How Inverters Work Basics

The new way for ultra-efficient air conditioners and heat pumps have modulating compressors and motors. A few years ago, it was rare to hear the question about how inverters work, but now the question is coming up more and more, so I wanted to write an article to explain how inverters work.

Inverters are used in air conditioning to modulate compressors and fan motors from 120% down to a minimum of 20%, although the minimum will vary from manufacturer to manufacturer according to part selection and engineering limitations. To truly understand how inverters work, one must have a basic understanding of electronics.

In electronics, a rectifier is used to change AC power (alternating current) to DC power (direct current). The difference between AC power and DC power is the sine wave produced. A rectifier is used to change the available power (AC) to DC.

The DC power can then use pulse-width-modulation of the DC current to change the frequency after the DC current is run through an inverter changing the DC power into AC power once again.  By changing the frequency of the AC power being used by the electric motor the speed can be changed thereby allowing the compressor and any other motor utilizing an inverter to be modulated from a minimum speed to a maximum speed.

The motors used in this process are brushless induction motors that should be specially rated for inverter duty use.

 

Modulation versus 100 Percent All the Time

If you find it difficult to understand the above just grasp the concept that the motor can be modulated from a minimum speed to a maximum speed. The minimum is usually 10 to 20 percent and the maximum is 100 percent of the motors rated RPMs. It is possible to run the motor over 100% of the rated RPM’s however, the service factor of the motor should never be exceeded. Having the ability to modulate the system one can see the advantages of having a demand-based system that only uses the amount of energy needed to get the job done.

Also added to this efficiency is the ability to soft start compressors and fan motors eliminating Locked Rotor Amps (LRA) of a motor and overcoming the initial resistance of going from a dead stop to 100% in a split second. This occurs with standard PSC motors. By eliminating the LRA or Locked Rotor Amps and by modulating the system based on load or demand the air conditioner or heat pump will run longer. Some people may say this hurts efficiency.

 

Cycling Issues and Wear and Tear

The answer to these doubters we must look at the usage of the air conditioner or heat pump system. In the heat of summer when maximum demand is necessary a properly sized air conditioner or heat pump will cycle on and off 4 to 6 times per hour. Of course, this depends on many factors and cycle times depend a lot on the system. Some inefficient systems may not turn off at all while an oversized system in a tight house will cycle more. Regardless, to get an accurate calculation of savings from one system to another the actual watts used must be measured with the conventional air conditioner or heat pump system.
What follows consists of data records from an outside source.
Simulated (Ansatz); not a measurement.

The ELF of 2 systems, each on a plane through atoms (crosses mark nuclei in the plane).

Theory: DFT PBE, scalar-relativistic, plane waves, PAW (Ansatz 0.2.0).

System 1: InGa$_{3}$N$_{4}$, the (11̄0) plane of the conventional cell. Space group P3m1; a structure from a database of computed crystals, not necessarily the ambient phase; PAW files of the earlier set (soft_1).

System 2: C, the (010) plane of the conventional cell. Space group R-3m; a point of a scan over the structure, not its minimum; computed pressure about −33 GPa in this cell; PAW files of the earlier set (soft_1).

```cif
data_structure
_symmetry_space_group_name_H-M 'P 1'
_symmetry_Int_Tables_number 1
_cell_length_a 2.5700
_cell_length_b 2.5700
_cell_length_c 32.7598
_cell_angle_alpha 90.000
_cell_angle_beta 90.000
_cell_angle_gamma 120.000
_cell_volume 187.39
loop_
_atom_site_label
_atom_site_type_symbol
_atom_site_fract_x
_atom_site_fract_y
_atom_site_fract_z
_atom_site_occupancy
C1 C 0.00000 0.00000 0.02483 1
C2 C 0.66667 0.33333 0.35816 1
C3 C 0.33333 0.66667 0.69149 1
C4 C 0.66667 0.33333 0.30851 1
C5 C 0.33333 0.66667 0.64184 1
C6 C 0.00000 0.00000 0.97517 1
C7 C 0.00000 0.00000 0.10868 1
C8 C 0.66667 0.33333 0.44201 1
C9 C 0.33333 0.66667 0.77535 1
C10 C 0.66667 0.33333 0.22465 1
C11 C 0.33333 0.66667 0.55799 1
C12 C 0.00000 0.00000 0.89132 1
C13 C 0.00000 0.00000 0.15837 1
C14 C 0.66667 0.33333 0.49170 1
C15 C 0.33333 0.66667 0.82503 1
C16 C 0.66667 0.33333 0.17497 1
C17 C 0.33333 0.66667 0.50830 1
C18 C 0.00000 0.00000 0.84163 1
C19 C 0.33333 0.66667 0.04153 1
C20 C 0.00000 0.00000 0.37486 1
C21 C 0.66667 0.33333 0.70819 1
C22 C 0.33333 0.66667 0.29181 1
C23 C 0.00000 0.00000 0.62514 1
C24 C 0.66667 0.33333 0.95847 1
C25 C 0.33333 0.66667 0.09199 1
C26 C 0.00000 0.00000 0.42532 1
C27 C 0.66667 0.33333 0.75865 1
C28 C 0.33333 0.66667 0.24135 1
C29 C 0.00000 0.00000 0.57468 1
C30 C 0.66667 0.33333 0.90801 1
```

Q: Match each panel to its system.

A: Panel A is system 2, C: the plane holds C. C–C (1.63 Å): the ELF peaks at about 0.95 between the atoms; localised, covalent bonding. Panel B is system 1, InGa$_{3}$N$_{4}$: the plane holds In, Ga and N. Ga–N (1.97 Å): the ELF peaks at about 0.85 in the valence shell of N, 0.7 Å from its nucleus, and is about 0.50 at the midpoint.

A comparison to inverter air conditioners or heat pumps can then be used to calculate savings from one system to the next. Inverter systems with soft start control eliminate LRA and the system running at full blast 100% during the typical cooling cycles.  Temperature swings are also narrowed with inverter air conditioners and heat pumps. Less temperature swing results in better comfort with more efficiency.

 

Inverter Control – Modulating Compressors and Motors

Now that we understand the basics of how inverters work how is an inverter controlled.  I can only surmise that the typical HVAC thermostat is only a part of the control as we need to know when to modulate the compressor and the fan motor down to a lower RPM or speed based on demand. The bottom line on this is it has to be based on superheating on the evaporator coil to protect the compressor from liquid slugging. As the compressor ramps down the condenser fan motor respond to the same signal as well as the indoor blow so they match the speed of the compressor.

If the compressor ramps up the condenser fan motor and the indoor blower motor ramp up and vice versa. Of course, manufacturers will have their own individual methods for controlling the speed of the compressor, the condenser fan motor, and the indoor blower motor but this is a minimum for control as it protects the compressor from liquid slugging. These new methods that use modulation are referred to as variable capacity refrigeration or variable capacity flow refrigeration.  Modulation gives you added comfort and efficiency.